Jacob's Cream Crackers


Take a large helping of cheesy nibbles, add a dollop of shag pile, combine with a hearty splash of Demis Roussos and you've got the perfect recipe for the Seventies dinner party. But while guests tucked into something creatively constructed out of artificial cream and glacé cherries, a rustling could be heard behind the scenes. For there was one other ingredient that no self-respecting chiffon-clad hostess could do without: the Jacob's Cream Cracker.

Jacob's crackers were to the cheeseboard what Peters was to Lee. And the familiar orange packet was as common at formal dinner occasions as the prawn cocktail and talk of David Essex's chest hair. By the end of a successful evening of entertaining there was not a moist mouth left in the house. At the height of their popularity they were the UK's top cracker, commanding a 50 per cent share of the market. The brand has proved such a hit with the British public that it's packaging has remained virtually unchanged for more than a century.

But why - when the French have always done it with a crusty baguette, the Greeks with nuts, and the Italians prefer it solo - do we have our cheese with a square of dry, hard wafer? One possibility is that our passion for the cracker stems from the days of Victorian restraint, when spicy foods were commonly believed to lead you to the heights of depravity. Evidently, tastelessness was next to godliness. Combine a bit of feisty Cheddar and pickle with something bland and you staunch the swelling tide of immorality, perhaps?

Despite its immense popularity with British cheese-lovers, however, the cracker is not as quintessentially English as you might expect. The cracker originates from America, where every well-stocked general store had a barrel of them to rifle through. They were cheap and easy to produce and were even thought to, ahem, keep you regular. Then William Jacob got wind of them and the Cream Cracker was born in his Dublin factory in 1885, from where they were packed in airtight cartons and shipped to homesick Britons around the world.

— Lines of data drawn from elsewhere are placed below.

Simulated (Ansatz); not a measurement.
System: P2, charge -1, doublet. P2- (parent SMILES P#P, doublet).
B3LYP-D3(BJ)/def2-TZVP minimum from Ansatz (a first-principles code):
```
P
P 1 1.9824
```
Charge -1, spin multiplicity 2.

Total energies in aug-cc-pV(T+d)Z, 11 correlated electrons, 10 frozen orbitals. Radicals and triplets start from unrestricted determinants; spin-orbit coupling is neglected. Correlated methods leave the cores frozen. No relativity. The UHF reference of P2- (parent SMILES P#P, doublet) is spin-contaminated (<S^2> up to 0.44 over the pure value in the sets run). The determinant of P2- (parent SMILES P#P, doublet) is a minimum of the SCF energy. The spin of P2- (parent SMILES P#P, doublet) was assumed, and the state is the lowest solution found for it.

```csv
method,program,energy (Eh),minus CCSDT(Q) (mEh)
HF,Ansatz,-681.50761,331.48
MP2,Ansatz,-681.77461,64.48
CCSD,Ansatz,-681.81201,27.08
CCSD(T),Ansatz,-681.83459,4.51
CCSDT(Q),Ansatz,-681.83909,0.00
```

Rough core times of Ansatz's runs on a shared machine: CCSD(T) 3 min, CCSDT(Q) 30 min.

These days, despite our Gallic cousins' preference for something crusty with their Brie, Jacob's is owned by French food giant Danone. And, although the brand is still top cracker in the UK, it seems our tastes are becoming more sun-dried and Italian than dry and crumbly. Not content to let our enthusiasm wane for this classic, however, Jacob's is now making things more exotic with a Mediterranean range. If that wasn't enough, we're being encouraged to cast aside the Wensleydale for a bit of Mozzarella and tapenade instead. The Victorians would not be amused, but it looks as if our love affair with the cracker is far from drying up.